A new report from the Council of Economic Advisers estimates that the United States is short at least 10 million single-family homes, significantly higher than prior industry projections and underscoring what officials describe as a long-term structural imbalance in housing supply.
The analysis reframes the housing shortage not as a shortfall driven solely by current demand pressures, but as the cumulative result of underbuilding that began after the 2008 financial crisis. Rather than comparing housing supply to population growth, the report uses a counterfactual benchmark: it projects how many homes would exist today if construction had continued at pre-2008 levels.
Under that approach, economists argue the country did not merely lag behind demand in recent years, but experienced a prolonged collapse in homebuilding that never fully recovered. Previous estimates from industry groups such as Freddie Mac and the National Association of Realtors placed the gap closer to 3.7 million to 5.5 million units, figures that primarily reflect near-term demand conditions rather than lost production over time.
The report attributes the persistent gap to a combination of factors, including tighter credit conditions after the financial crisis, rising construction costs, labor shortages in the building sector, zoning restrictions, and investor caution following the housing market collapse. It notes that single-family construction activity has remained below historical norms for much of the past two decades.
Policy responses under consideration include measures to expand housing credit access, streamline regulatory approvals, and reduce development delays tied to environmental review processes. Some proposals in Congress also target institutional investors in the housing market, reflecting growing political attention to affordability concerns ahead of upcoming election cycles.

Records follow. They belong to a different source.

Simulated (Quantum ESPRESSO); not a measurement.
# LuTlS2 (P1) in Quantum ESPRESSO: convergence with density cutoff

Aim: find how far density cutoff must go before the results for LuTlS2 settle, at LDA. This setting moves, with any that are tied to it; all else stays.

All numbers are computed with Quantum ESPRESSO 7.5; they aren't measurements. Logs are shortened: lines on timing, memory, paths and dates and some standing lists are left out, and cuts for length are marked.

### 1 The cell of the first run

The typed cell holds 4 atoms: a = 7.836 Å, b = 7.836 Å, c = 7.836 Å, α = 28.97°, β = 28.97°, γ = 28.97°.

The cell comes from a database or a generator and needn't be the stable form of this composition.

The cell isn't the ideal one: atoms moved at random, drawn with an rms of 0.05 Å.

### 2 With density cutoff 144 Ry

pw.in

At the same time, elevated mortgage rates continue to weigh on both buyers and developers, with 30-year fixed rates hovering above 6 percent. That environment has constrained construction activity and reduced purchasing power, complicating efforts to close the supply gap.
The report concludes that the housing shortage reflects broader structural constraints in the U.S. economy, arguing that prolonged underproduction has contributed to reduced affordability, weaker labor mobility, and widening regional disparities in housing access.